The United States Navy’s Pacific Squadron hove to in the sparkling waters off Monterey, California, on October 19, 1842. Townspeople gathered to wonder at this visitation. Commodore Thomas ap Catesby Jones surveyed the scattering of adobe houses strung along dirt streets radiating from the waterfront, framed by green-and-brown hills and mountains rising in a protective arc inland. Jones was about to make history, the first conquest of a foreign port by the United States forces in wartime. . . . Jones had seen copies of diplomatic exchanges between Mexico and the United States suggesting that war was imminent. He also knew that his government feared that France or Britain had designs on California. A clipping from a Mexican newspaper said that a war had really started. Jones planned to take California.

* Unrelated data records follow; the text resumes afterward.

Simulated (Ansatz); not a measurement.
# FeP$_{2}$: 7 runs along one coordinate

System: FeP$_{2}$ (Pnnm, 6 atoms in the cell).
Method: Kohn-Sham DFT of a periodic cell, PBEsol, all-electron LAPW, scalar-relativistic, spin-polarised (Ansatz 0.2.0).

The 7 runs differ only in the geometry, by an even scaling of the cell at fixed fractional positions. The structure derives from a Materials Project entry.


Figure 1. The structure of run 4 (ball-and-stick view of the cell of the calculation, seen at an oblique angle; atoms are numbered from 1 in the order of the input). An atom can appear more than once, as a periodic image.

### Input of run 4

Jones ordered his guns to fire a few rounds. The crowd on shore cheered, because the governor, General Manuel Micheltorena, told the people that the yanqui sailors were saluting. A ship’s boat flying the Stars and Stripes headed ashore, and the portly governor drew his sword in order to salute in return. A young officer stepped out of the boat and read a statement declaring that a state of war existed between his country and Mexico. The United States Navy was taking possession of the port of Monterey and demanded its surrender. The governor said that there was no war that he had heard of, and he must confer with his council before answering the summons. A party of sailors and marines landed the next morning, the demand was renewed, and the governor surrendered to the overwhelming naval power. The Mexican flag came down, the United States flag rose, and the marines began patrolling a very friendly place. Jones received a dispatch that night informing him that there was no war. The next morning he apologized and returned Monterey to its own leaders in a ceremony oiled by many toasts of brandy. Jones’ ship fired a real salute, this time to the Mexican flag, the happy people of Monterey waved goodbye, and the Pacific Squadron weighed anchor and headed out.*

This event gives us some insight into several things, a few of which include: 1) the hair-trigger status of relations between Mexico and the United States–war would commence between the two republics just four years later, 2) American designs on California which were fueled by the rhetoric of Manifest Destiny in the 1830s and 40s, 3) American fear that a rival state would arise and bar it from extending itself to the Pacific coast–Oregon at this time was jointly held by Britain and the United States, and it was becoming clear that this situation could not go on indefinitely.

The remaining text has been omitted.